But one meditation, in particular, shortly before the holidays, really stands out. 

I astral traveled to a new location at the edge of the woods surrounding my Inner Sanctuary (a technique we’re learning in Splendor), following a winding path through thick undergrowth, the entire twilit landscape shrouded in a purplish-blue glow. 

At path’s end, I found myself before the sturdy oaken door of a castle, and before I could puzzle out how to open it, the door swung inward with a creeeeeeak. I was standing before a double-curved staircase, impossible to see where it led in the inky-blue shadows.

The magnetic pull to ascend was impossible to resist, and at the top, the space opened to reveal a vast library, shelves upon shelves spanning so dizzily high, it felt like an optical illusion. The ceiling was a living galaxy, with one star burning brighter than the rest, expanding as it descended into a humanoid shape, hovering above me. 

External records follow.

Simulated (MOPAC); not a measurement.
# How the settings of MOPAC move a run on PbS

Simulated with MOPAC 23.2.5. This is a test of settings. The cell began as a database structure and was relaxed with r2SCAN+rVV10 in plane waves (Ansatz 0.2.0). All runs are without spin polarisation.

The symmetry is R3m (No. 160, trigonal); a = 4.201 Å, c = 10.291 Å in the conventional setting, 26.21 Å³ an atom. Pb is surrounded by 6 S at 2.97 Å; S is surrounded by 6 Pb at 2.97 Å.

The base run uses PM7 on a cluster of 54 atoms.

Much of what this guide shared feels softly private, but what’s relevant here is the writing advice they imparted. In short, they asked me to think of each piece, not “merely” as, say, a blog post or an Instagram caption, but as a key. A key that unlocks a pocket of the universe. 

Each time I sit down to write–lighting a candle, cueing up music, taking a few drops of 69herb’s Clear the Way–I imagine forging a magical key that’s designed to unlock a very specific place. 

Just a few weeks of exploring this new approach, I’m already feeling multiple, simultaneous unfurlings of self-permission and a burning desire to see how information wants to be channeled through me

Rather than anxiously scanning to see how everyone else on the planet has done it and whether mine is as good or not or better or not enough or or or

I’m finding immense joy and fascination in mapping my preferences, stretching out my creative limbs. 

I’ve begun writing a series of essays exploring the fundamentals of Jungian Magic as seen through this new cosmic key-hole of mine, and I’m excited to share them with you in the coming weeks. 

Until then, here’s to discovering what wants to be lived, spoken, dreamt, felt, and marveled at through you

You’re so miraculously unique. You know that, right? 

And when you peel away all the stuff that doesn’t feel quite right, the stuff that doesn’t truly light you up unless you talk yourself into it…there you are. Bright. Shining. And one of a kind.